Post # 1
okay I have seen with many couples that its not they don’t completly love each other it’s just that they have been together for a while and they seem to grow less fond of each other. I often even see married couples go into sexless marriages and I don’t want that for my marriage. I love my fiancé a lot and our realtionship was never easy it was a very hard struggle and their was a lot of fighting and arguing a lot in the beginning of the realtionship but with patience and understan I have learned to love my fiancé more. Now my realtionship with my fiance was a struggle at first because he was so in love with me at the beginning of the realtionship and it took me around 18 months in our four years together to truly return his love that he had towards me. And while me and my fiance do have good conversations and he had really improved on his social skills we are still very different. I am an extrovert and he is an introvert so out realtionship can be hard on the both of us. However the one thing I love about him is his romantic and affectionate side. He loves to cuddle with me and he must kiss me at least a 1000 times a day. I want us to be like that old couple from the movie up when we are in our 80s. I hope and pray that we never go into a sexless marriage because me and him will both go crazy if we don’t bang each other at least once a day lol. I want us to always be affectionate towards each other and a big fear I have is that as we grow older we won’t love each other as much as we do now. I mean I love him so much right now and I don’t want that to ever change. We also made a promise to each other saying divorce is not an option and we will grow old togther. But I just fear that the love I have for him now will stop. Is this an irrational fear
Post # 2
jennymack89: Nope, as we get older and spend time together we love each other more. It takes effort from both ends, but we keep the fire alive!
Post # 3
your partner. You’re = you are
Post # 4
no but i do believe it is a different kind of love. i just read aziz anzari’s modern romance. he talked about 2 kinds of love passionate love and companionate love. when you are with your partner for a long time passionate turns into companionate. he did a lot of research on the topics and shows how the brain behaves differently and shows the 2 different kinds as you age with your partner.
Post # 5
We’ve been together over 12 years — I definitely love him more. And more and more and more all the time. I’ve never lost that excited happy feeling that comes when I see him walking up the street.
Post # 6
Absolutely not. We haven’t been together long, but I love him more every single day.
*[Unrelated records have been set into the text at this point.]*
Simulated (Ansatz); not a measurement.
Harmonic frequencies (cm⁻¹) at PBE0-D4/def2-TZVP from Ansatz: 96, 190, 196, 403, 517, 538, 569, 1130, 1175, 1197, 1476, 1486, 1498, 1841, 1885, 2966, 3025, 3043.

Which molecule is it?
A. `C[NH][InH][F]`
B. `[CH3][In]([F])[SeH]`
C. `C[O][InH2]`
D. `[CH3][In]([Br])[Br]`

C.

Love is hard. Sometimes I want to wring his neck and sometimes I just want to yell, but we all have our off days. Being married and being in love isn’t like fairytales. You won’t always agree, you won’t always get along, some days you’ll fight, but when you come over that bump in the road together, you’re stronger on the other side.
Post # 7
Don’t assume that people in less affectionate relationships are not in love.
It’s not realistic to think that every day for 60 years that you and your partner will make love or kiss each other “1000” times.
But, the bottom line is that your relationship will be what you and your partner make it.
Post # 8
jennymack89: No, but I think that as you grow as individuals it may result in you growing apart. None of us will be the same in 5 years time, let alone 30-50 years.
Post # 9
jennymack89: Just be prepared because sh*ts gonna happen. JOb stuff, family stuff, money stuff – anything. And that can affect your relationship. If you have a good, strong relationship you’ll likely weather those peaks and valleys. I’m sure those married couples who are sexless now didn’t expect to be that way either. Hopefully you both go into it with a “we can conquer anything” attitude, but it’s not always going to be 1000 kisses a day. Does he keep track??
Post # 10
I think it depends on whether you’re willing to work at your relationship or not.
I love Darling Husband now more than I did 3 years ago, or 5 years ago, or 7 years ago. But that doesn’t mean it’s always sunshine and roses.
Post # 12
- Wedding: September 2016 - Cambridge Mill
jennymack89: I think this is why it’s important that you are a compatible pair. If you fight all the time I can see the love not lasting because you will always be grumpy with each other. If you enjoy lots of things together as you get older and continue to do those things together, I think love can last and grow. You will appreciate each other more too, all the times they helped you when you needed them etc.
Sex may not be as imporant when you get older but that’s okay! I think older people will still do it and enjoy it. I’d ask my 95yr old Grandfather but he may have a heart attack if I do! LOL
Post # 13
- Wedding: September 2016 - Cambridge Mill
alamana: Yay I love that! <3
Post # 14
i gotta say your goal posts are unrealistic and focused on the physical. Your relationship was a year of struggle and fighting and with patience you *learned* to love him? And come on, at least once a day? For life? God speed.
I think what keeps a great marriage afloat is friendship and enjoying, accepting, supporting each other… Not PDA and over the top passion always. That stuff ebbs and flows. Sex is an important part but not everything… Personality and character is the day in day out reality- and what should reignite the affection.
Post # 15
I think you love your partner in different ways as the seasons change in your life. When we were first together it was lusty love. We couldn’t get enough of each other’s bodies, we never stopped telling each other how sexy and hot the other one was and it was intense but not familiar yet.
Then it became relaxing love. We could talk all night, we knew histories and anecdotes and favourites and hatreds. This was the time when we ‘knew’ we were with the right person, that this love ran deep and always would.
Then came the flush of marriage love. We were comfortable enough to fight, to be grumpy in the mornings, to say no to sex, to ignore each other without worry that it ‘meant’ something. Here we were past relaxed and into raw. Foilbles, flaws and issues rose to the surface and our communication styles were invented. We quickly became problem solvers and mediators and crisis management whizzes. Here is where we made each other better. Work shy, we have never been.
Then it became calm love. We don’t kiss every single day but we feel an unbreakable connection. Sex is not a crucial part of our marriage but we are amazing at it. There is no face he pulls I do not know how to read. We finish sentences, predict behaviours, make the same jokes and we already know we can conquer anything. Storms we have weathered successfully and with confidence. We are not two independant people anymore but a team stitched together matter of factly because life would not be better any other way.